CUDA Device Query (Runtime API) version (CUDART static linking)

Detected 1 CUDA Capable device(s)

Device 0: "GeForce RTX 2080 Ti"

CUDA Driver Version / Runtime Version 10.2 / 8.0

CUDA Capability Major/Minor version number: 7.5

Total amount of global memory: 11019 MBytes (11554717696 bytes)

MapSMtoCores for SM 7.5 is undefined. Default to use 128 Cores/SM

(68) Multiprocessors, (128) CUDA Cores/MP: 8704 CUDA Cores

GPU Max Clock rate: 1545 MHz (1.54 GHz)

Memory Clock rate: 7000 Mhz

Memory Bus Width: 352-bit

L2 Cache Size: 5767168 bytes

Maximum Texture Dimension Size (x,y,z) 1D=(131072), 2D=(131072, 65536), 3D=(16384, 16384, 16384)

Maximum Layered 1D Texture Size, (num) layers 1D=(32768), 2048 layers

Maximum Layered 2D Texture Size, (num) layers 2D=(32768, 32768), 2048 layers

Total amount of constant memory: 65536 bytes

Total amount of shared memory per block: 49152 bytes

Total number of registers available per block: 65536

Warp size: 32

Maximum number of threads per multiprocessor: 1024

Maximum number of threads per block: 1024

Max dimension size of a thread block (x,y,z): (1024, 1024, 64)

Max dimension size of a grid size (x,y,z): (2147483647, 65535, 65535)

Maximum memory pitch: 2147483647 bytes

Texture alignment: 512 bytes

Concurrent copy and kernel execution: Yes with 3 copy engine(s)

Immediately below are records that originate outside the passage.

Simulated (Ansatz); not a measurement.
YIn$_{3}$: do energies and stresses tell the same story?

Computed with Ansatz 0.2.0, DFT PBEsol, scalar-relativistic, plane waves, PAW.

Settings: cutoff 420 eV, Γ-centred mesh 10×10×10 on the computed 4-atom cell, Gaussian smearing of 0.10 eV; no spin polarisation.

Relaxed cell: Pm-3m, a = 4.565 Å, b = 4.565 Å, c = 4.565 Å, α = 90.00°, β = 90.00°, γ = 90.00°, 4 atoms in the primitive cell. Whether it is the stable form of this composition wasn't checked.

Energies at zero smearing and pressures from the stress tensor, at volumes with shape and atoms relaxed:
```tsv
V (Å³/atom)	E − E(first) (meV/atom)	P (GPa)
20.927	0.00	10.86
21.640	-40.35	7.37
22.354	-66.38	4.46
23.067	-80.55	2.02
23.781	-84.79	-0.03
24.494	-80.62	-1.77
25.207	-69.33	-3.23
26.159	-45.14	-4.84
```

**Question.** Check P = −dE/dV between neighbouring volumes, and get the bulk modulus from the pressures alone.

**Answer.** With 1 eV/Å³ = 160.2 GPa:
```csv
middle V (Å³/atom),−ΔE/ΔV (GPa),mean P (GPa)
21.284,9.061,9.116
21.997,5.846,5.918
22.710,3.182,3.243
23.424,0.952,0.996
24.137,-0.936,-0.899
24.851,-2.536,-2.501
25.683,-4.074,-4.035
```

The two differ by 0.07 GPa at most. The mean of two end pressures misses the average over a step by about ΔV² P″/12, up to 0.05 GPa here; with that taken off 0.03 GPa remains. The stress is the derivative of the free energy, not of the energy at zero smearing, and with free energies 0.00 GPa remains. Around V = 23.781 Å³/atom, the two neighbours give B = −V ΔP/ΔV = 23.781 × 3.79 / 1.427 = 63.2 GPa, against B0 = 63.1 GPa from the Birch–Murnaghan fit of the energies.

Run time limit on kernels: No

Integrated GPU sharing Host Memory: No

Support host page-locked memory mapping: Yes

Alignment requirement for Surfaces: Yes

Device has ECC support: Disabled

Device supports Unified Addressing (UVA): Yes

Device PCI Domain ID / Bus ID / location ID: 0 / 2 / 0

Compute Mode:

< Default (multiple host threads can use ::cudaSetDevice() with device simultaneously) >

deviceQuery, CUDA Driver = CUDART, CUDA Driver Version = 10.2, CUDA Runtime Version = 8.0, NumDevs = 1, Device0 = GeForce RTX 2080 Ti

Result = PASS

You can also run "nvidia-smi" command (use -l flag for looping i.e. -l 1 for every second):

$ nvidia-smi

Wed Apr 29 10:44:19 2020

+-----------------------------------------------------------------------------+

| NVIDIA-SMI 440.64 Driver Version: 440.64 CUDA Version: 10.2 |

|-------------------------------+----------------------+----------------------+

| GPU Name Persistence-M| Bus-Id Disp.A | Volatile Uncorr. ECC |

| Fan Temp Perf Pwr:Usage/Cap| Memory-Usage | GPU-Util Compute M. |

|===============================+======================+======================|

| 0 GeForce RTX 208... Off | 00000000:02:00.0 Off | N/A |

| 30% 31C P0 54W / 250W | 0MiB / 11019MiB | 0% Default |

+-------------------------------+----------------------+----------------------+

| 1 GeForce RTX 208... Off | 00000000:81:00.0 Off | N/A |

| 36% 36C P0 30W / 250W | 0MiB / 11019MiB | 0% Default |

+-------------------------------+----------------------+----------------------+

+-----------------------------------------------------------------------------+

| Processes: GPU Memory |

| GPU PID Type Process name Usage |

|=============================================================================|

| No running processes found |

+-----------------------------------------------------------------------------+

Note: GPU Util in both the GPUs are 0%. If the GPU jobs are running, you will see some values. Also check the driver version: 440.64

If your application support communication among both the GPUs in a node, use:

srun --x11 -p gpu -C gpu2080 --gres=gpu:2 --pty /bin/bash

If you forget to load the cuda module, you won’t be able to load cuda libraries and encounter an error as follows:

./deviceQuery: error while loading shared libraries: libcudart.so.3: cannot open shared object file: No such file or directory

Compiling Cuda Code

Request a gpu node

srun --x11 -p gpu -C gpu2080 --gres=gpu:1 --pty /bin/bash

Copy hello.cu file from /usr/local/doc/CUDA

cp /usr/local/doc/CUDA/hello.cu .

Load the cuda module

module load cuda

Compile:

nvcc hello.cu -o hello

Execute:

./hello

output:

Hello World!

Batch job

Use this slurm script: job.sh

#SBATCH --time=10:00:00

#SBATCH -p gpu -C gpuk40 --gres=gpu:1

#SBATCH -N 1 -n 6

#SBATCH -o cuda_test.o%j

module load cuda

deviceQuery

Submit the job:

sbatch <job.sh>

You should be able to obtain the same results as above in cuda_test.o<jobid> file in your working directory.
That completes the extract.